The irony is further driven home, Black said, by the fact that it was her discovery that killer whales were migrating from the Pacific Northwest to Monterey Bay, likely because of a decline in northern chinook salmon, that led the National Oceanic and Atmospheric Administration to begin its study of the animal.

Black, co-owner of Monterey Bay Whale Watch, said her separate research work has all but stopped since 2006, when 15 armed agents and police stormed into her house with a search warrant. The impact then and now has been devastating, she said.

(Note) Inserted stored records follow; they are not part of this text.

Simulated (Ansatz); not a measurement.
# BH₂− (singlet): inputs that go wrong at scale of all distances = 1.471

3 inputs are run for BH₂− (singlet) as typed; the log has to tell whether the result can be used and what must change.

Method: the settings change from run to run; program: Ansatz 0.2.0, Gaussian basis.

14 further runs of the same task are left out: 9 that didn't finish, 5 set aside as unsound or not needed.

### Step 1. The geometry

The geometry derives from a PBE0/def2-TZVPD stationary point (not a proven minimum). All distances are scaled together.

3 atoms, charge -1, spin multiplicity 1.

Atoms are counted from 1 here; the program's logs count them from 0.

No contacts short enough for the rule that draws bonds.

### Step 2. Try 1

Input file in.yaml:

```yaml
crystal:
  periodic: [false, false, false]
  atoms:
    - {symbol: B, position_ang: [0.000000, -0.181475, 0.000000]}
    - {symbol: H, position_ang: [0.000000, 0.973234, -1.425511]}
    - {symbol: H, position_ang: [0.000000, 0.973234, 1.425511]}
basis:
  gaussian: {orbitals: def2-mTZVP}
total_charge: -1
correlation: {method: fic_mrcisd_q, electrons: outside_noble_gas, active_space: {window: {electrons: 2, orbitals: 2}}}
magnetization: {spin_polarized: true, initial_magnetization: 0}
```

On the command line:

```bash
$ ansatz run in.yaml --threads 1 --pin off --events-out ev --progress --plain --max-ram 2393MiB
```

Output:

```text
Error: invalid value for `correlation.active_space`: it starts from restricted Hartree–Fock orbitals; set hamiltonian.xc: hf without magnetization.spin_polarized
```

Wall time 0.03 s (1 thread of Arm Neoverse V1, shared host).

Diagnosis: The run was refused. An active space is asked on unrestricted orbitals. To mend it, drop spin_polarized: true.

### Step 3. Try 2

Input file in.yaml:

"This is my whole life. This is not just some side thing that I do," an emotional Black said late Tuesday at her attorney's office in Monterey. "The stress has been tremendous for me. I've been to the doctor several times and the money is (costly). But I just can't plead to something I didn't do."

Black is charged with violating the Marine Mammal Protection Act by feeding

killer whales on two occasions, in 2004 and 2005. Black said she merely positioned a piece of blubber from a dead gray whale calf closer to her research boat so she could film the orcas that killed it and were feeding.


"I am steadfast that I wasn't feeding the whales," she said.

The grand jury, impaneled by the U.S. Attorney General's Office, indicted her on two counts alleging she doctored a video of an encounter with a humpback whale during a commercial cruise in 2004, then lied about it.



Black notes that she is not charged with harassing any of the whales, something her permit allowed her to do. She said the video she provided to a NOAA investigator was edited for her passengers, who can buy it for subsequent viewing, and she denies she represented it as anything else.

Federal investigators and prosecutors have declined comment outside of the four-page indictment.
Black will be arraigned on the charges Thursday in U.S. District Court in San Jose. Her attorney, Larry Biegel, said he will plead not guilty and ask for her release without bail, noting she has remained available to the government since it began its investigation six years ago.

At the time, Black was allowed as a "co-investigator" to conduct biopsies of killer whales and observe their feeding patterns under the umbrella permit of the National Marine Mammal Laboratory in Seattle, a branch of NOAA, whose investigator later led the inquiry into Black. Biegel, who is representing Black with San Francisco attorney Mark Vermeulen, said they have no idea what prompted the investigation. Black said she thinks the agency believed she was selling video or photographs taken from her rigid-hulled inflatable research vessel.



It is illegal to profit from government-funded research. Black, whose work has been featured on National Geographic Channel and helped win an Emmy for BBC's "Blue Planet," said she has only been paid once for her ocean footage, and that was taken from her commercial whale-watching boat.

The only thing she did with footage of the conduct she is charged with was show it to a marine conference in Norway, she said. It was the first time orca feeding, most of which happens under water, had been captured on video.

"It's not like she was hiding it," Biegel said.

It was 2004, during a record-setting spring season of orca attacks on gray whales in Monterey Bay. The region is one of the best for orca research because the shore-hugging grays have to cross the deep Monterey Canyon, exposing them to their predators.

Black said she was trying out a pole camera for the first time. The tool allowed her to plunge a small camera into the murky water and display the video on a monitor on board.

A mother gray whale had lost her battle to protect her calf and orcas were shredding its blubber in the water. A piece floated near her boat in choppy waters. To keep it nearby, she said, she threaded a line through the thin blubber on the torn edge and left it floating. One end of the line remained in the boat.




A killer whale lunged up from beneath, took the blubber and disappeared below, where the camera captured it and other whales "sharing" their meal. Black said she tried the technique again in 2005, though no whale took the blubber.

Among its provisions, the 1972 Marine Mammal Protection Act prohibits interfering with feeding in a way that would alter an animal's normal behavior.

"I've seen this hundreds of times over 20 years," said Black. "I know what I did didn't alter their behavior at all. Feeding whales, to me, is that I went to Safeway and bought a whole bunch of blubber and started throwing it out there."

She bitterly recalled attending a November marine conference in Florida where a NOAA investigator displayed a poster of images captured from YouTube of people feeding dolphins. The investigator said she contacted the creators and told them to take down their posts.

"They got warnings," she said. "I feel I've done something horrible to the whales the way I've been treated. I'm not a criminal."